Sometimes all the safeguards the real estate industry has put in place to help prevent buyer’s remorse after purchasing a house still don’t work.
The process takes time for a reason, and you aren’t getting a home inspection for the fun of it. It can happen. You can buy a plot of disappointment.
It’s never easy to bounce back from purchasing a house you quickly wish you hadn’t bought. You’ve moved in. You may have nowhere else to go. You’ve not only spent a lot of money, but a lot of time and energy. And the law isn’t necessarily on your side. Still, if you’re determined to get your money back, or at least some satisfaction, you’ll want to remember the following.
Know your rights. Here’s the good news. You are (probably) within your rights to sue someone who knowingly sells you a house with serious problems.

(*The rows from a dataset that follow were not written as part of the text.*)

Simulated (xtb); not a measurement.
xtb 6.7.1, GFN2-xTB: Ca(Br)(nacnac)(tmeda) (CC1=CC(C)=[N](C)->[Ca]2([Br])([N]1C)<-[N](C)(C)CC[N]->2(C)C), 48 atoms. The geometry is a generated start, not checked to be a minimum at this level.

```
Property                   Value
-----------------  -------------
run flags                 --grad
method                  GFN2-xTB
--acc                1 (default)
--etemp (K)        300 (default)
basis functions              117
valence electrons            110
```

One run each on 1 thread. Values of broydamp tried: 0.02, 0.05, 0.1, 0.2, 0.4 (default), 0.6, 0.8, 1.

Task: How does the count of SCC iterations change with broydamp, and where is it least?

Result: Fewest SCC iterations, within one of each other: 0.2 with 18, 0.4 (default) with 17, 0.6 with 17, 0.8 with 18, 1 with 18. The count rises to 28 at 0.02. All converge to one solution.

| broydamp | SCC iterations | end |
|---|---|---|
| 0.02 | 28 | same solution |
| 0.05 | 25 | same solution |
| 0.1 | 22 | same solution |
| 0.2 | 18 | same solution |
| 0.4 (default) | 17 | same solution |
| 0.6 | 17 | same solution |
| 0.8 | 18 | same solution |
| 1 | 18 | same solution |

“Most U.S. states have a home seller disclosure law that requires a seller to disclose defects in the home that they are aware of. Such defects include foundation and structural issues, roofing, HVAC, fireplace, basement, plumbing, electrical, siding, floors, walls, windows and even appliances,” says Lance Luke, owner of Construction Management Inspection, in Honolulu, Hawaii.
Maybe most importantly, he adds: “The seller disclosure case law actually mandates that the seller disclose not only what they know, but what they should have known.”
It’s another story in the Lone Star State, says Matthew Young, owner of Autus Properties, a custom home builder in Plano, Texas.
“Generally, Texas is buyer beware when buying a home,” Young says. “The real estate promulgated form gives buyers time periods to make inspections of anything and everything they feel is relevant.”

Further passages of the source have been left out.